Proceedings

  • Simulating quickly a large number of repetitions of an experiment is a powerful tool in statistics. Simulations can be performed and explored individually by students in the classroom with graphics calculators like the TI83(Plus). Applications are estimating the probability of an event, predicting the profit in a game of chance, approximating the probability distribution of a random variable, drawing samples from a population, testing the quality of the random number generator. These applications will be illustrated with examples.

  • Statistical reasoning is often presented as a variety of problems that are explained through a series of "tests" - usually leaving many students bewildered. One of the key elements that is missing from such treatment is building a foundation for understanding what statistical reasoning is and how it works. Simulations, made possible by technology such as graphing calculators, can provide students a conceptual basis for inference. Generating sampling distributions can help them analyze the behavior of a given statistic, explore whether a given observation is unlikely, investigate how changing sample size changes the distribution, explore different kinds of distributions and what makes them different, and give them a sense of how to reason from data. Examples from the world outside of the classroom illustrate how simulation can be a tool in making sensible decisions and give students opportunities to see why statistics is important.

  • Drawing from web-based materials previously developed to supplement on-campus sections of an introductory statistics course for graduate students in education, the author started offering an on-line virtual class in the fall of 2001. The course, designed for doctoral students already participating in a program making extensive use of web-based materials, relied on students working independently with the on-line material (that included course lectures and notes) supported by access to the instructor using e-mail and the telephone. End of course performance was lower and much more variable than had been expected. Many students expressed the need for much more organization and contact with the instructor. Comparisons are made with reports of more successful virtual courses suggesting the need for a much greater degree of instructor supplied organization and direction.

  • Teaching probabilities to preschoolers is a very important task as daily decision making is based on probabilities. Although all children are well acquainted with probabilistic terms very few discussions are held in their classrooms because most of the preschool teachers are not prepared to teach probabilities. This study presents a way of teaching probabilities using Internet games and the constructivism theory.

  • This paper will report about the realisation and use of St@tNet, an interactive internet course on introductory statistics. St@tNet has been realised by a consortium of several French-speaking universities for distance education purposes. After a survey of the resources provided by Internet for teaching statistics, and especially of similar courses, we will present the product and its current use.

  • Emerging evidence suggests that people do not have difficulty judging covariation per se but rather have difficulty decoding standard displays such as scatterplots. Using the data analysis software Tinkerplots, I demonstrate various alternative representations that students appear to be able to use quite effectively to make judgments about covariation. More generally, I argue that data analysis instruction in K-12 should be structured according to how statistical reasoning develops in young students and should, for the time begin, not target specific graphical representations as objectives of instruction.

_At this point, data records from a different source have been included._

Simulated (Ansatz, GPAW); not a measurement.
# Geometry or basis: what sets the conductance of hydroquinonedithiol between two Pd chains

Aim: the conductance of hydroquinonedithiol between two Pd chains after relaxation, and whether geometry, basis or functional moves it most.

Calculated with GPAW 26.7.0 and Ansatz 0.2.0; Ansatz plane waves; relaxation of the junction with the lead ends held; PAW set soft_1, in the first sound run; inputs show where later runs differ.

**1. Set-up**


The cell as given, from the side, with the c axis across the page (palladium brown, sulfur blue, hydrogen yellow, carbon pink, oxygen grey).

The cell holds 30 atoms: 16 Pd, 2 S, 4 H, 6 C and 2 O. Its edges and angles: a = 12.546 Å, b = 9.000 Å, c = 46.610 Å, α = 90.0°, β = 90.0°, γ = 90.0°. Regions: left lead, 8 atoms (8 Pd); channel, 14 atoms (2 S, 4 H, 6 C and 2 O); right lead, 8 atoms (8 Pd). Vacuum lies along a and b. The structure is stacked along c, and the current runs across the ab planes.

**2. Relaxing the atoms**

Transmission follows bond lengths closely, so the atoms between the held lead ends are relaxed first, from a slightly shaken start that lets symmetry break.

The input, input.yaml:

  • This paper describes a project that involves statistical researchers and software designers in a collaboration designed to accelerate progress in research on statistical thinking and the development of effective software tools for statistical education; the two tools in question are TinkerPlots and Fathom. Most of the paper is devoted to a description of teachers analyzing a dataset first without, then with technology and to a discussion of the implications of such observations for both research and software development.

  • This paper contrasts two types of educational tools: a route-type series of so-called statistical minitools (Cobb et al., 1997) and a landscape-type construction tool, named Tinkerplots (Konold & Miller, 2001). The design of the minitools is based on a hypothetical learning trajectory (Simon, 1995). Tinkerplots is being designed in collaboration with five mathematics curricula and is open to different approaches. Citing experiences from classroom-based research with students aged ten to thirteen, I show how characteristics of the two types of tools influence the instructional decisions that software designers, curriculum authors, and teachers have to make.

  • In an ideal world, science students would act as scientists do: investigating their own questions, designing experiments, and so forth. This paper reports on curriculum development and field testing that takes a step in this open-ended direction. To do this, we have focused on integrating more data analysis into science activities; this also gives students a chance to use more mathematics, in an understandable context. This mathematics includes work with functions and variation. A closer look at plausible activities shows us that principles of measurement connect these elements; furthermore, a broad view of measurement reconnects us to our original goal: to expose students more directly to the nature of science.

  • Research on learning and commercial software development competes strongly for a project's scarce resources, and yet they have widely overlapping goals. If they could be made to coexist, their synergy could improve both processes. On the research side, to use software to help understand how students perceive and learn statistical concepts requires a software platform that is stable, easy for students to use, and flexible enough to allow different models to be tried; that is, the research benefits from a smoothly functioning development process. On the development side, there is great need for insight into the learning process to inform the software design, and need for research methods to test whether any given design works with students and improves their statistical understanding.